Architecture

The core of the simulator is composed of a discrete event-based engine that manages every activity carried out by the agents during their life-cycle using a priority event queue, ordered by time. The main building blocks of the simulator are the following:

The event-based engine is at the core of the simulator and is fed by events produced by the agents. Any entity that can interact with or produce events is considered to be an agent. During the simulation execution, events are handled sequentially, in chronological order. Whenever any agent does an action or takes a decision, it generates and inserts new events into the priority queue.

Engine#

The simulator was implemented from scratch using Python 3.7.9. An object-oriented paradigm was adopted, where each agent is a class instance. The engine was developed on top of the SimPy 4.0.1 library [1], a process-based discrete-event simulation framework. Under this paradigm, processes are used to model the behavior of active components, such as bicycles and users. Processes live in an environment and interact with the environment and with each other via events . The most important event type for our application is the timeout , which allows a process to sleep for the given time, determining the duration of the activity. Events of this type are triggered after a certain amount of simulated time has passed.

Infrastructure#

The workflow of the simulator is described as follows: initially, Simpy's environment is created, and the provided infrastructure data is used to generate users, bikes, stations, and the road network. Users are introduced into the environment at a given location and departure time, and their task is to move to the specified target location using the defined mode of transportation. The location data is given in terms of longitude and latitude. The characteristics of the bike-sharing system are defined in the bikes module. If required, station data is also included in its corresponding module. Parameters for users, bikes, and stations are specified in their respective modules.

Geospatial data#

The geospatial information is provided by the geospatial data module, which contains a) the road graph, b) buildings data, and c) geospatial indexing system. Among these, only the road graph is strictly necessary to perform the simulation. Buildings data is optional, as it is used to generate users' origin and destination locations inside the buildings. This process yields realistic locations and avoids geographical obstacles such as highways or rivers. The geospatial indexing system is also optional, as it is used for the demand prediction and rebalancing manager, explained more in detail in Demand Prediction and Rebalancing.

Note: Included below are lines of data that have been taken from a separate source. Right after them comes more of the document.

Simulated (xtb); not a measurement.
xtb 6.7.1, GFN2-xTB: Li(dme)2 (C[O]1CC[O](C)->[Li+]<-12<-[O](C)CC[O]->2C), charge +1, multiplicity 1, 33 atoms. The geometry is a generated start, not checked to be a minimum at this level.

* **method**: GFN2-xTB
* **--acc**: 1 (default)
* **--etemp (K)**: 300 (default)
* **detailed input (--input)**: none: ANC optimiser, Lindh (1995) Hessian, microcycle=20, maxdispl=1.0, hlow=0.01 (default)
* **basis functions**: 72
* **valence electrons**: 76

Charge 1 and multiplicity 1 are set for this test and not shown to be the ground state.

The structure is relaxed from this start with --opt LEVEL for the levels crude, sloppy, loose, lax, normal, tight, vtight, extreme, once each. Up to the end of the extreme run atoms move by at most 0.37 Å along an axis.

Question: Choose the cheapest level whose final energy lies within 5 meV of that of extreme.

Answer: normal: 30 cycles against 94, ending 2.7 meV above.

Geospatial data was obtained using OpenStreetMap services. Given the bounding box of the city under study, OpenStreetMap highway tag is queried, downloaded, and converted into a directed and weighted graph, denoted as road network from this point onward.

User demand data#

The demand considered for the simulation is based on Bluebikes public bike-sharing system usage data. The user generation process takes advantage of this historical usage data and the buildings' spatial data. Buildings data is used to generate users' origin and destination locations inside the buildings. This process yields realistic locations and avoids geographical obstacles such as highways or rivers. The impact of variations in the demand was analyzed by repeating the simulations with a randomized distribution of the scattering of the origins and destinations in buildings within 300 m around stations.

Routing Manager#

The routing manager is in charge of choosing the most appropriate route (usually the shortest path) to transport people and vehicles around the urban space. This is a critical service and needs to be computed fast and with high resolution to yield results as close to reality. For the task of routing in road networks, an optimized fork fork of the Pandana Python library was implemented, as it uses contraction hierarchies (CH) to calculate super-fast travel accessibility metrics and shortest paths. The numerical code is in C++.

Contraction Hierarchies#

The contraction hierarchies algorithm is a speed-up technique for finding the shortest path in a graph, and it consists of two phases: preprocessing and query. To achieve its speed-up, CH relies on the fact that road networks do not change frequently. Given a directed, weighted graph $G(V,E,C)$ with vertex set $V$ , edge set $E$ and cost function $C: E \rightarrow \mathbb{R}^+$ , the goal is to preprocess $G$ in such a way that the subsequent shortest path queries specified by a source node $s$ and a target node $t$ can be answered very quickly. In the preprocessing phase, $G$ is augmented by additional edges $E'$ , which are shortcuts that represent the shortest paths in the original graph $G$ . In addition, a natural number is assigned to each node $v \in V$ , called $level(v)$ [2]. In the query phase, a bidirectional Dijkstra algorithm is applied on the augmented graph $G^\star$ . Amongst all nodes settled from the Dijkstra, the one where the added distances from $s$ and to $t$ are minimal determines the shortest path from $s$ to $t$ . The query is highly efficient because the modified Dijkstra can discard the majority of the nodes and edges of $G^\star$ while visiting only a small portion of the graph $G^\star$ [2].

Additional modules#

The charging manager, the rebalancing manager, and the demand prediction modules will be discussed in greater depth under each mode of transportation.

References

[1] Matloff, N., 2008. Introduction to discrete-event simulation and the simpy language. Davis, CA. Dept of Computer Science. University of California at Davis. Retrieved on August, 2(2009), pp.1-33.

[2] Geisberger, R., Sanders, P., Schultes, D. and Delling, D., 2008, May. Contraction hierarchies: Faster and simpler hierarchical routing in road networks. In International Workshop on Experimental and Efficient Algorithms (pp. 319-333). Springer, Berlin, Heidelberg.